Privacy advocates, worried that the Defense Department is sinking millions of dollars into unproven online voting systems, are suing the Pentagon for the release of long-promised test results on whether Internet-based voting is safe. The subtext of the lawsuit is that after spending millions on online voting experiments — in 2010 alone, the Defense Department’s Federal Voting Assistance Program received $9 million from Congress to design and test Internet-based voting — privacy advocates worry that online voting could spread in the United States without proper vetting. The Electronic Privacy Information Center, a D.C.-based advocacy group, filed a lawsuit last month against the Pentagon, under the Freedom of Information Act, to compel the release of the results of the department’s test of its online voting system. Ginger McCall is the director of EPIC’s open government project. “Voting is an integral part of our democratic system,” she said, “and it is imperative that the public have information about whether or not e-voting systems are really secure and reliable before they are used or more money is spent on their acquisition.”

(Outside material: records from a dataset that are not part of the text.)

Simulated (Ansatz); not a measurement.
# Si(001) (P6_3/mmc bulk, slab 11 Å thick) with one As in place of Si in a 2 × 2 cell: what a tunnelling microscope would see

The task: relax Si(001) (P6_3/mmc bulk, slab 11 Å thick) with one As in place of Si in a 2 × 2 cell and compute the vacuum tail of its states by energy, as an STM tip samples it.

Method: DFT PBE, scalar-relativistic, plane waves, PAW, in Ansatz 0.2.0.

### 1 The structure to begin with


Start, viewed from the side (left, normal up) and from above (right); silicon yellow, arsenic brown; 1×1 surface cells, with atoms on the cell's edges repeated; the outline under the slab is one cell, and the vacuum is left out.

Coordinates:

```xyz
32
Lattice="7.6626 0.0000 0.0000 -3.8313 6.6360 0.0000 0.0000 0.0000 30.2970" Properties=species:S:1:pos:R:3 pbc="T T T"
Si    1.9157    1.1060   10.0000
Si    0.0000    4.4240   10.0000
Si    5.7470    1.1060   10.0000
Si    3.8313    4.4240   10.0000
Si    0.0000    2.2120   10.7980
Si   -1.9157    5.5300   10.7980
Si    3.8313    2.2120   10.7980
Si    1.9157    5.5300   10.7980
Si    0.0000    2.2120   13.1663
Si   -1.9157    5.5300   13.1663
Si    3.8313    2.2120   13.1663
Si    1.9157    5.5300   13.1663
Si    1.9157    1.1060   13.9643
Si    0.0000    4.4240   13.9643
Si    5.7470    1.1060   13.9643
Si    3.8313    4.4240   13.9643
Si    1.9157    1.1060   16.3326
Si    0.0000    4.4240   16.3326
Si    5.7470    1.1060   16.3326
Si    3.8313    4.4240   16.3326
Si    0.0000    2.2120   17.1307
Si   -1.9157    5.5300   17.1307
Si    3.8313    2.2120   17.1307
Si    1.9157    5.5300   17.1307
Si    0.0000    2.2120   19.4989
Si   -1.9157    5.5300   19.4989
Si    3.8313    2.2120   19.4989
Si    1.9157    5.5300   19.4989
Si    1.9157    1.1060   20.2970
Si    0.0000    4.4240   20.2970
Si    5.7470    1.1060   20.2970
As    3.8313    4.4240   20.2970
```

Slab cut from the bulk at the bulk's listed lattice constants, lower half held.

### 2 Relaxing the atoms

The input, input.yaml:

… A group of computer scientists and other technologists, including Princeton’s Ed Felten, Stanford’s David Dill, and Johns Hopkins’s Avi Rubin have issued a statement urging caution on the spread of online voting until those worries can be addressed.
“Election results must be verifiably accurate — that is, auditable with a permanent, voter-verified record that is independent of hardware or software,” reads the statement.
“Internet voting should only be adopted after these technical challenges have been overcome,” it continues, “and after extensive and fully informed public discussion of the technical and non-technical issues has established that the people of the U.S. are comfortable embracing this radically new form of voting.”